Lola McNaughton, along with two sisters and a brother, was stolen from her mother in 1951 and didn't see her again until 1980. Over the last year, McNaughton has travelled around NSW with the Aboriginal organisation Link Up and heard hundreds of stories of forced separation and its consequences.

She told Green Left that grief and inter-generational trauma of forced removal are major underlying causes of many mental and physical health problems in Aboriginal communities today, including alcohol and substance abuse, violence, high infant mortality, low life expectancy rates and parental incarceration. Forty-three of the 99 deaths investigated by the Aboriginal deaths in custody commission were people who had been separated from their families as children.
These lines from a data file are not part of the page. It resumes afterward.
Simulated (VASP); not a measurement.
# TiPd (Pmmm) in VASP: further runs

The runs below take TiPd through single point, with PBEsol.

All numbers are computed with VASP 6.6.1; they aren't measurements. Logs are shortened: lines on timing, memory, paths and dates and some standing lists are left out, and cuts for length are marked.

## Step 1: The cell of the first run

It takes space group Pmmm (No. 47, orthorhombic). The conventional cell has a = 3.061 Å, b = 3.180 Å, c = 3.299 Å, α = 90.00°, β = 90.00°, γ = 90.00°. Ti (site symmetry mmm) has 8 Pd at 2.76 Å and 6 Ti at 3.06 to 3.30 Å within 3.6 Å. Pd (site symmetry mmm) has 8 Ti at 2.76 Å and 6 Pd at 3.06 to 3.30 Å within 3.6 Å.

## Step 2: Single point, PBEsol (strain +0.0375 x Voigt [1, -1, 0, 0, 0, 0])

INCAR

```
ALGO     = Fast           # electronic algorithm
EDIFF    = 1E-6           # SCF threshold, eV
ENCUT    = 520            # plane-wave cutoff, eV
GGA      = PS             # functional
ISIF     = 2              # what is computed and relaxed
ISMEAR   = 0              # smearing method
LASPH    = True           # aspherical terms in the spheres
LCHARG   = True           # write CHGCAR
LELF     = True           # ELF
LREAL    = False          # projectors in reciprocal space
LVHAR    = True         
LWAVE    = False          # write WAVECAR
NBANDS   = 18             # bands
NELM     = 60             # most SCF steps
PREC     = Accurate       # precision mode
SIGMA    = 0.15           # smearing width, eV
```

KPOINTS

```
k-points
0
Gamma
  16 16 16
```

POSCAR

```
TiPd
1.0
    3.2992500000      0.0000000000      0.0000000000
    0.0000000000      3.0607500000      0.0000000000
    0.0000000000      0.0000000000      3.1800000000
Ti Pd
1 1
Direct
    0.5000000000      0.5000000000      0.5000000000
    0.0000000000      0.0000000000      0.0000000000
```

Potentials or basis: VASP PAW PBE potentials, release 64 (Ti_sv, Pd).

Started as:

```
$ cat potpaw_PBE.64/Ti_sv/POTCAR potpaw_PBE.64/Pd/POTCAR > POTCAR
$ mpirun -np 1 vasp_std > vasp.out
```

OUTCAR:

Many of the stolen children were taken from their families for being "neglected". Since missions and reserves were considered places where Aborigines would eventually die out, these were always minimally resourced, thus creating the conditions of neglect for which the children were removed.

Continued separation

The laws sanctioning the theft of Aboriginal children were abandoned 27 years ago. But the continuing effects of that past, combined with grossly inadequate funding for Aboriginal housing, health care, community services and job creation today, and the social consequences of racism, poverty and cultural dislocation, all contribute to a high rate of state intervention in Aboriginal families. This makes Aboriginal children still vulnerable to forced separation from their families. Currently:

  • Aboriginal children in Victoria are five times more likely to be on a protection order and 12 times more likely to be in placement and support services;

  • nationally, indigenous children are 18.6 times more likely than non-indigenous children to be held in detention centres;

  • in WA, indigenous children are 32.4 times more likely to end up in detention.

Indicating that the Coalition's determination to undermine the stolen children inquiry is largely motivated by budgetary considerations, Herron said on October 1 that "money might compound the problem ... the opportunity to talk about ... the hurt and harm that has occurred ... [and] get it out of your system ... can do a lot more".

McNaughton responds: "We're sick and tired of hearing that it's all in the past. It's still affecting Aboriginal people today. It can't just be gotten out of our system at an inquiry — once the bottle is opened, the lid cannot just be put back on. There are a lot of young Aboriginal people very angry about the denial of what has happened."

Compensation

HREOC's Aboriginal and Torres Strait Islander social justice commissioner, Mick Dodson, says Herron's remarks "are an affront not only to Aboriginal people, but to all parents who have had their children stolen from them".

He points out that the inquiry is only examining the principles which might justify and determine the nature of any compensation for those affected. Dodson told Green Left that by raising the compensation issue, Herron is "deliberately trying to muddy the waters" and discredit the inquiry as a money-grabbing exercise.

Compensation is a separate issue which is being taken through the courts (there are currently two cases in progress, including Williams'), and trying to attach it to the inquiry is "not going to stop people from exercising their legal rights", he said.

According to McNaughton, compensation is important: "Past governments had no trouble finding enormous amounts of money to implement their policies of absolute control and genocide of Aboriginal people. The people affected do want compensation, and the Australian government does owe us." Most victims of the separation policy, she says, "simply want the money, even just small amounts, to give to their own children — a gesture that their own parents were never able to make".

Even if the stolen children do win financial compensation through the courts, however, to even begin to right the wrongs of centuries of racial oppression and the persistent discrimination faced by Aboriginal people in all spheres of society will take more than a bit of cash. It demands land rights, Aboriginal control over Aboriginal affairs and preferential treatment in access to social services, education and jobs.